Vanessa Chong, longtime executive director of the American Civil Liberties Union Hawaii chapter, will be retiring in early 2018. Chong first joined the ACLU staff in 1981 and became the organization’s executive director in 1984.
“Vanessa is leaving us a vital and strong organization and we look forward to a smooth transition,” said ACLU of Hawaii Board President Barbara Ankersmit in a May 15 news release.
The affiliate has grown in size, effectiveness and influence statewide during Chong’s tenure, according to Ankersmit. “The ACLU has been at the forefront of many of Hawaii’s key civil liberties and civil rights issues and we are grateful that Vanessa has been at the helm through every challenge,” she said.
“When Vanessa took over as executive director in 1984, Hawaii’s prisons were in deplorable conditions,” Ankersmit said. “The ACLU filed its first class action lawsuit that year in partnership with local and national ACLU lawyers to challenge those conditions in the courts.”
The local ACLU has also proven itself a tireless advocate and key partner on issues such as ensuring the equal protection of the laws for racial, ethnic and religious minorities, protecting reproductive rights, securing marriage equality for same-sex couples, encouraging fair treatment of homeless individuals, and ensuring free speech and protest rights for all points of view. “The ACLU must continue to help Hawai`i be vigilant in protecting hard-won freedoms while constantly striving to raise awareness about their importance,” said Ankersmit.

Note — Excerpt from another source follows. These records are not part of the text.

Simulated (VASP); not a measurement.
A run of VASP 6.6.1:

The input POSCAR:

Chong is confident that the ACLU will be even stronger in the years to come. “Civil liberties and civil rights are being eroded as never before,” Chong said. “The ACLU is the one organization whose years of experience give it the unparalleled breadth and depth to successfully counter these threats.”
The ACLU affiliate has appointed a search committee and will post the position nationwide later this month.
The ACLU of Hawaii is an affiliate of the nationwide ACLU, the country’s premier organization dedicated to protecting civil liberties and civil rights since 1920. A non-profit and non-partisan organization, the local ACLU has more than 4,000 members and donors, a staff of seven and an annual budget of more than $1 million.
The mission of the Hawaii affiliate of the ACLU is to protect the civil liberties contained in the state and federal constitutions through litigation, legislative and public education programs statewide. The ACLU is funded primarily through private donations and offers its services at no cost to the public. The ACLU does not accept any government funds.